How to create robust standard errors, clustered by firm ID

Philippe Foultier

Join Date: May 2020

Posts: 12
#1

How to create robust standard errors, clustered by firm ID

26 May 2020, 04:26

Hi guys,

I am currently using a data panel set and want to do a simple pooled OLS regression. I have included time fixed effects, and now, corresponding with a reference paper, want to create "Robust standard errors, clustered by firm ID". I am quite new to Stata and wonder how I can 1) correctly do a pooled OLS regression, although I might have already found the way to do so myself, but most crucially, which I have issues with, how to create these robust standard errors clustered by firm ID. I am not an expert on econometrics and would appreciate any help with this, thank you so much!
Tags: None
Andrew Musau

Join Date: Oct 2014

Posts: 10191
#2

26 May 2020, 06:45

Technically, if you include time fixed effects, you cannot refer to the regression as pooled OLS.

Code:

regress depvar indvars i.time, cluster(firmID)
1 like
Comment
Philippe Foultier

Join Date: May 2020

Posts: 12
#3

26 May 2020, 07:13

Originally posted by Andrew Musau View Post

Technically, if you include time fixed effects, you cannot refer to the regression as pooled OLS.

Code:

regress depvar indvars i.time, cluster(firmID)

Thank you so much for the response Andrew! I will refrain from using that term, then, thanks for the suggestion. Also, I wonder, what exactly do you mean by "i.time" in your code?

Best,

Philippe
Comment
Carlo Lazzaro

Join Date: Apr 2014

Posts: 17707
#4

26 May 2020, 07:30

Philippe:
-i.time- tells Stata that -year- is a categorical variable; it impies the use of -fvvarlist- notation.

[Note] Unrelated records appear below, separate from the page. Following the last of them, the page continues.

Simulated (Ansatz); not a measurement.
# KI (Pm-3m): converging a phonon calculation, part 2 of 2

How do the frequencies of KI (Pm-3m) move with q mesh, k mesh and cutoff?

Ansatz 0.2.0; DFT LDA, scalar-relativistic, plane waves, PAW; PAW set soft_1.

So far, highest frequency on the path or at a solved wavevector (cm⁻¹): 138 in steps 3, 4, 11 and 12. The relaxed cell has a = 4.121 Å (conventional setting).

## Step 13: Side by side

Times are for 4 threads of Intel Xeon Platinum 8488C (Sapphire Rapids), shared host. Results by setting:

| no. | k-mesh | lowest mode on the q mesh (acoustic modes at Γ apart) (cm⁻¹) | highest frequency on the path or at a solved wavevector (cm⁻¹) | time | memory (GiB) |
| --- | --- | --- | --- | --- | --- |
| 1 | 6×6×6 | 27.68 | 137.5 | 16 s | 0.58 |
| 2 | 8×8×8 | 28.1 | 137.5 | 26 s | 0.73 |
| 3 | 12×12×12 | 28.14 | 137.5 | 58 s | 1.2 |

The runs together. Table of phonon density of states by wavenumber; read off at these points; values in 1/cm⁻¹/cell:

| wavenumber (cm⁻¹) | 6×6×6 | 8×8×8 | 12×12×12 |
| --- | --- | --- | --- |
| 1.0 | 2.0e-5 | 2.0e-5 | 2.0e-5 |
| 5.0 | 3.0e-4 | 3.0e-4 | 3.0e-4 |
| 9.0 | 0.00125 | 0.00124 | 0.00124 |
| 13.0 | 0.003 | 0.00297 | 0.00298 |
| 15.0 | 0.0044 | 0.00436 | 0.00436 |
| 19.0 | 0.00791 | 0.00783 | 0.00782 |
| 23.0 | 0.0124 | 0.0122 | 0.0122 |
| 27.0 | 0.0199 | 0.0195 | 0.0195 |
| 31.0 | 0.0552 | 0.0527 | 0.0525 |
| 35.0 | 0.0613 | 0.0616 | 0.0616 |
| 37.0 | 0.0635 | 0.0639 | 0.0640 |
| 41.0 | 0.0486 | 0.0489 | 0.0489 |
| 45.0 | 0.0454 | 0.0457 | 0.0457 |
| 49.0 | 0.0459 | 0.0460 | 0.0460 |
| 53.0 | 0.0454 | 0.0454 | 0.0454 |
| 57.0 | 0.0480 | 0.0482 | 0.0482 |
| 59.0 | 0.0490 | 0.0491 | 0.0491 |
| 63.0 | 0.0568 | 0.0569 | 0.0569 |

Last edited by Carlo Lazzaro; 26 May 2020, 07:35.

Kind regards,
Carlo
(Stata 19.0)
2 likes
Comment
Andrew Musau

Join Date: Oct 2014

Posts: 10191
#5

26 May 2020, 07:32

In #1, you state

I have included time fixed effects

The way to do this using regress is to use time dummies. So I have a variable called time and I am including time dummies to capture time fixed effects. If your time variable is named year, then you use "i.year". See factor variable notation

Code:

help fvvarlist

Nb. Crossed with Carlo's helpful reply.
2 likes
Comment
Philippe Foultier

Join Date: May 2020

Posts: 12
#6

26 May 2020, 07:50

Thank you Carlo and Andrew for your responses! I have uploaded my file for a bit of context. Specifically, I will have column L as my independent variable, column F-J as my dependent variables, column R as another independent variable, then column T to AK as my independent variables representing my time dummies (2018-2001) and column AUM to AU representing another type of dummies ("Property type" dummies). For both my property type and time dummies, I would prefer to have them be fixed, which I assume I can achieve through eliminating one year from the time dummy selection and one property type from the property type selection.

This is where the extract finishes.